One very simple solution is to extend the multiline string syntax to allow any number (at least 3) of double-quote characters as the delimiter:

let myVeryExcellentString = """"""""""""
    let address = """
        John Jacob Jingleheimer Schmidt
        555 Main Street
        Lake Wobegon, MN
        """
    print("\(address)")
    """"""""""""

If at least 4 double-quotes are used, then it is a raw string where nothing is escaped.

4 Likes
#83

Trying to summarise this discussion, I would say there is an underlying tension between people who:

  • Think these strings will be rare, so are happy with some semi-verbose to verbose marker (#rawString, #rawStringLiteral, #stringLiteralWithoutEscaping(customDelimiter:, …), several dozen quotation marks in a row plus the string has to be multi-line, etc).
  • Think that these strings will be common, so want a concise marker (r"…", \"…", '…', etc).

#raw is probably somewhere in the middle there, but it’s unclear if that puts it in the Goldilocks zone or no man’s land.

As noted by several people, including the author, the original proposal didn’t really do itself any favours here because it lacked good examples, especially since it’s generally agreed that regular expressions deserve special attention of another form. The updated proposal has some more examples, which are somewhat helpful, but aren’t really definitive for me.

A related issue is the question of how many special string forms Swift should have. If you want several more, then a syntax that generalises would be preferred (e.g. verbose: #specialString(arguments:…), concise: r"…", s"…", t"…", …). If you think raw strings are about the last form needed then something simpler will suffice (e.g. verbose: #rawString(…), concise: \"…", '…' if it’s not reserved for character-like things).

7 Likes
Pure Bikeshedding: Raw Strings (why yes, again!)
Pure Bikeshedding: Raw Strings (why yes, again!)
Pure Bikeshedding: Raw Strings (why yes, again!)
(John Holdsworth) #84

Thanks for this. It is a very concise summary of exactly the status of this review.

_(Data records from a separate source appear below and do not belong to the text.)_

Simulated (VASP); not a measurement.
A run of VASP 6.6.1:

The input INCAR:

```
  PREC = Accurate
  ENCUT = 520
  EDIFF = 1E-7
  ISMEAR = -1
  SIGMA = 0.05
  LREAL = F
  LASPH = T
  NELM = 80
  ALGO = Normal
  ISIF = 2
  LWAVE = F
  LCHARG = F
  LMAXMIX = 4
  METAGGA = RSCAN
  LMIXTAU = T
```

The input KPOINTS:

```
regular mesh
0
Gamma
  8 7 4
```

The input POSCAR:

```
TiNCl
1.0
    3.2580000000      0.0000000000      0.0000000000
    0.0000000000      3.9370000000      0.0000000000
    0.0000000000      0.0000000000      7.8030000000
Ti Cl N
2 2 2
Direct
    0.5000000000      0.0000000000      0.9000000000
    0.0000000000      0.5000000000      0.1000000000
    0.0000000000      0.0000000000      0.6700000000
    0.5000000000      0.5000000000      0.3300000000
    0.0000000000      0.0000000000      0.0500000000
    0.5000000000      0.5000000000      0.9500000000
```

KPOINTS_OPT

I’ve not been able to get the new version of the proposal merged so we’ll have to proceed as is. The bulk of the multi-line string review was discussed with reference to @brentdax’s excellent rewrite which was never merged which was a shame.

The current version of the proposal I have PR’d is here now

As before if you can think of any worthwhile updates please file a PR.

Very few changes with respect to last revision except I have added that the proposal does not put forward custom delimiters due to their complexity.

#85

I am a strong -1 because of this.

Custom delimiters are a minimum requirement for in-source raw strings. The only other viable option is to externalize raw strings into their own files, and introduce syntax for assigning the text content of a file to a variable at compile-time.

The best possible outcome for this proposal now is that it gets returned for revision. Second-best would be “Rejected on the specifics, but the idea itself is not rejected.”

1 Like
(Erica Sadun) #86

If @johnno1962 were to change that to allow a single-character custom delimiter as suggested upthread, namely:

#rawStringLiteral(X"unescaped raw string"X)

where X could be any Character chosen by the end-coder and known a priori to not be included in the literal string (with a similar version X""" and """X I suppose), would that flip your negative response?

1 Like
#87

Any Character? You mean like this one? C̷̙̲̝͖ͭ̏ͥͮ͟

I suppose one Character is technically sufficient, but it would take a lot to convince me that it is the best option.

(John Holdsworth) #88

Perhaps custom delimiters shouldn’t have been excluded so abruptly without explanation but there are a few problems with it including it in the proposal:

  • It opens up distracting dimension of discourse about what the syntax should be though those mentioned already upthread are perfectly fine as long as they allow a default delimiter.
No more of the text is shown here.